What a turnaround for Tom Brady and the New England Patriots.
Brady finally looked like a quarterback who has 50,000 yards in his career, becoming the sixth to reach that milestone and throwing for two touchdowns as he rebounded from the second worst loss of his career for a 43-17 victory over the Cincinnati Bengals on Sunday night.
Six days after a 41-14 loss to the Kansas City Chiefs unleashed criticism from Patriots doubters, the offense broke out of its season-long slump. Brady threw for 292 yards and Stevan Ridley had 117 of the team's 221 yards rushing against a team that had allowed an NFL-low 11 points per game.

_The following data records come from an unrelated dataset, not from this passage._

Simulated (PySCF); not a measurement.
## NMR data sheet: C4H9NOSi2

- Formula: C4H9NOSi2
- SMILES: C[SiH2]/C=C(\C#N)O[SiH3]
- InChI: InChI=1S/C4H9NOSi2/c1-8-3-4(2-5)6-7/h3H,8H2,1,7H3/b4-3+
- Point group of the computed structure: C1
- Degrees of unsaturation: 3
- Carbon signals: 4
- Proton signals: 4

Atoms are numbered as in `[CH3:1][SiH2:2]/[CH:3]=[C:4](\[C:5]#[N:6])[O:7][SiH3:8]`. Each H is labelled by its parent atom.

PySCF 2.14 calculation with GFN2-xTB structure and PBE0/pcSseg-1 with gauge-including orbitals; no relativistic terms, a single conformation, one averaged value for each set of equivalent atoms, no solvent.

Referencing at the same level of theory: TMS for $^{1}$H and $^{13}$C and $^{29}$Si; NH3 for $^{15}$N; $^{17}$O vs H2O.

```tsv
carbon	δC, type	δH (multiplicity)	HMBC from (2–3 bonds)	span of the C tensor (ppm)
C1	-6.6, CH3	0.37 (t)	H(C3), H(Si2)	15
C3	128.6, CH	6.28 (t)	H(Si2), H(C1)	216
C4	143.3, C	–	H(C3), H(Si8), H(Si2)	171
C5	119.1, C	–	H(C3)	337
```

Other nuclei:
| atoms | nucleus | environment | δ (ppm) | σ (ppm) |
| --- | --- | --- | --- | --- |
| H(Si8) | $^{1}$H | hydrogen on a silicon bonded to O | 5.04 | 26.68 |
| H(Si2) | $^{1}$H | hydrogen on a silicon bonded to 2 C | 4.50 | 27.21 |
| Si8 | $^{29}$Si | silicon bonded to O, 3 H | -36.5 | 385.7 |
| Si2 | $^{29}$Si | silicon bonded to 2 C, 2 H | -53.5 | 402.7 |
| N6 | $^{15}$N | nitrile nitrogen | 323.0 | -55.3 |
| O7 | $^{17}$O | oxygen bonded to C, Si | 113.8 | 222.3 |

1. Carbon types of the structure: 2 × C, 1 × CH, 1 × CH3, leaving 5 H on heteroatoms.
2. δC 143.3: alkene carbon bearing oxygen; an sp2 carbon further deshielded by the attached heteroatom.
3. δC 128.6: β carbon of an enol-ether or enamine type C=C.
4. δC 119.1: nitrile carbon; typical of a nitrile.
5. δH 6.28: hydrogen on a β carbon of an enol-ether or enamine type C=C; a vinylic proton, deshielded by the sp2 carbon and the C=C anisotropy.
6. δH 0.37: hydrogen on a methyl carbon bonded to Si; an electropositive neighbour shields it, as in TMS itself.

The Patriots (3-2) surpassed that by scoring on their first two possessions on Ridley's 1-yard run and Brady's 17-yard pass to Tim Wright. They led 20-3 at halftime before the Bengals (3-1) cut it to 10 points on Andy Dalton's 37-yard pass to Mohamed Sanu.
But Cincinnati came no closer and became the last team to lose a game this season. The Arizona Cardinals also began the day at 3-0, but lost to the Denver Broncos.
The Bengals were coming off a bye and had trailed for just 48 seconds in their first three games. But they never led Sunday as Ridley scored just 4:57 into the game.
Stephen Gostkowski added five field goals, the most in his nine-year career.
Brady hadn't thrown for more than 249 yards this season but topped that as he completed 23 of 35 passes. His 27-yard completion to Rob Gronkowski put him over the 50,000-yard mark and he connected for Wright's touchdown on the next play.
The fans then chanted "Bra-dee! Bra-dee!" They shouted it again when the Patriots began a drive early in the second quarter.
Brady boosted his total to 50,232. John Elway is fifth with 51,475.
"It was a long week. We dug deep. (I'm) proud of everybody," Brady said.
Dalton was 15 of 24 for 204 yards and was sacked for the first time this season when Chris Jones tackled him 3 minutes into the fourth quarter. Dalton's second touchdown pass, a 17-yarder to A.J. Green made it 34-17.
But the Bengals lost three fumbles and failed to convert their seven third-down plays.
"If you turn the ball over and don't make any third downs, you have a chance to have this happen to you," Bengals coach Marvin Lewis said.
The Patriots were surrounded by doubters after the rout in Kansas City. Was Brady no longer one of the NFL's top quarterbacks? Did he have enough talented players around him — a rebuilt offensive line and mediocre receivers — to help him?
For one night, at least, he did.
"We don't sit around listening to what everybody else says," Patriots coach Bill Belichick said. "We try to do the best we can."
Brady was sacked just once and completed his first two passes, 20 yards to Brandon LaFell and 30 yards to Wright, who had his best game since being acquired from Tampa Bay just before the season for six-time Pro Bowl guard Logan Mankins.
Not a bad start for a quarterback who had led the Patriots to only 46 points in the previous 14 quarters.
Brady got plenty of help from his defense, which allowed just 121 yards in the first half, and his special teams as Kyle Arrington scored on a 9-yard return after recovering Brandon Tate's fumble on a kickoff. That made it 34-10 just 6 seconds after Brady's 16-yard touchdown pass to Gronkowski.